The Whitewhale page is useful because it makes the offer concrete. It is also where buyers should slow down. Very low prices and unlimited-traffic language can be legitimate when capacity is shared, oversubscription is managed and abuse rules are strict. They can also become pressure points when network events, noisy neighbours, support queues or supplier costs rise. Whitewhale's own comparison table says entry plans share 500 Mbps while other text on the page says high-speed uplink at 1-3 Gbps on all VPS.
That may be a presentation inconsistency rather than a service contradiction, but it shows why the exact committed rate, fair-use boundaries and congestion practice should be confirmed before relying on the plans for production workloads.

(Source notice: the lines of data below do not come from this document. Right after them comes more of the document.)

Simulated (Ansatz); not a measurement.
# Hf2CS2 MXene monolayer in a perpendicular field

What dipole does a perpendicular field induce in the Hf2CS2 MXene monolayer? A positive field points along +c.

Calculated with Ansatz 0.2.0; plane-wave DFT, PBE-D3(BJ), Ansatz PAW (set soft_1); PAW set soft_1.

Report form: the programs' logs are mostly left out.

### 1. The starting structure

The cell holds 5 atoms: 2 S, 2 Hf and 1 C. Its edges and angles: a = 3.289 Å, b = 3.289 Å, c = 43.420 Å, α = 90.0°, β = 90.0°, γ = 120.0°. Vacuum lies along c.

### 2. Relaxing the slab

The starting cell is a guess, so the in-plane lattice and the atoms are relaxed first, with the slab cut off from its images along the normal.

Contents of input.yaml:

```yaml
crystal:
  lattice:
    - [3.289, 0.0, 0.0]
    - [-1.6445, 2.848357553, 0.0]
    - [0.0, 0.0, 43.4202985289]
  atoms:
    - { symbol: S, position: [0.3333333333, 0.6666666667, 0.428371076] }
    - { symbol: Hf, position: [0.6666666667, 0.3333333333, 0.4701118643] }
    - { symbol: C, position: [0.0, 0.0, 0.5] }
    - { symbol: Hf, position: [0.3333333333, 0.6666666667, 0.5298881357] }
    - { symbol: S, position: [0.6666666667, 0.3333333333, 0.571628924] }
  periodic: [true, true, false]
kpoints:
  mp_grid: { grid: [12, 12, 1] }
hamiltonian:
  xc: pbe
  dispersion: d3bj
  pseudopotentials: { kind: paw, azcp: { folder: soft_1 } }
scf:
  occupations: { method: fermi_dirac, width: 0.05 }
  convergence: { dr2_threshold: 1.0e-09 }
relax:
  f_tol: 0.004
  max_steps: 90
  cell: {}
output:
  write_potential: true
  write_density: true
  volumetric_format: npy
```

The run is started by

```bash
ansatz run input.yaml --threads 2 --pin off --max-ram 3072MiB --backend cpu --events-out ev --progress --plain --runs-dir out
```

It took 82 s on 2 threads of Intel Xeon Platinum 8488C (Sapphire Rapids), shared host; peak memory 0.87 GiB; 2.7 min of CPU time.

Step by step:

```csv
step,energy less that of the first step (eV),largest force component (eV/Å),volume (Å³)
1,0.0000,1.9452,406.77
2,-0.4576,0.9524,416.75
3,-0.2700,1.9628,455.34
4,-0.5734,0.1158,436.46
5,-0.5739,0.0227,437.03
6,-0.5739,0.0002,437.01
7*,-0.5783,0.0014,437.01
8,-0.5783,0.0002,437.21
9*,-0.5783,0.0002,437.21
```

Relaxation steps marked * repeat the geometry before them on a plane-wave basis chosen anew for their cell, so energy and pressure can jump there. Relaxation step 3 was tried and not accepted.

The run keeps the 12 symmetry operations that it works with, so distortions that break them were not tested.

The product cluster also separates several roles that customers may experience as one service. Eternity is the UK company. ety.one is the brand and account gateway. etyCloud is the hosting application. Whitewhale is the VPS/cloud offer with the strongest public network claims. The identity surface is under auth.ety.one, and the payment surface appears under checkout.ety.one. The document centre is under documents.ety.one. In practice, a customer outage can arise in any of those layers. A server may still run while the account portal is unavailable. The account portal may be reachable while the customer's routed IP range is degraded.
Billing may fail while compute is healthy. The public footprint should therefore be read as a service chain, not a single system.
This is also where Cloudflare enters the picture. HTTP headers for ety.one, cloud.ety.one, auth.ety.one, checkout.ety.one, documents.ety.one and Whitewhale show Cloudflare at the web edge, and public DNS for ety.one, cloud.ety.one and whitewhale.help resolves to Cloudflare address space. That is a normal and often sensible choice for public web delivery. It also means the visible website path is not the same thing as the AS201830 customer-server path. Cloudflare can mask origin location, absorb some web-layer attacks and keep a marketing or account page reachable even when the provider's own routed prefix has a different problem. The web surface is evidence of service presentation, not proof of back-end compute resilience.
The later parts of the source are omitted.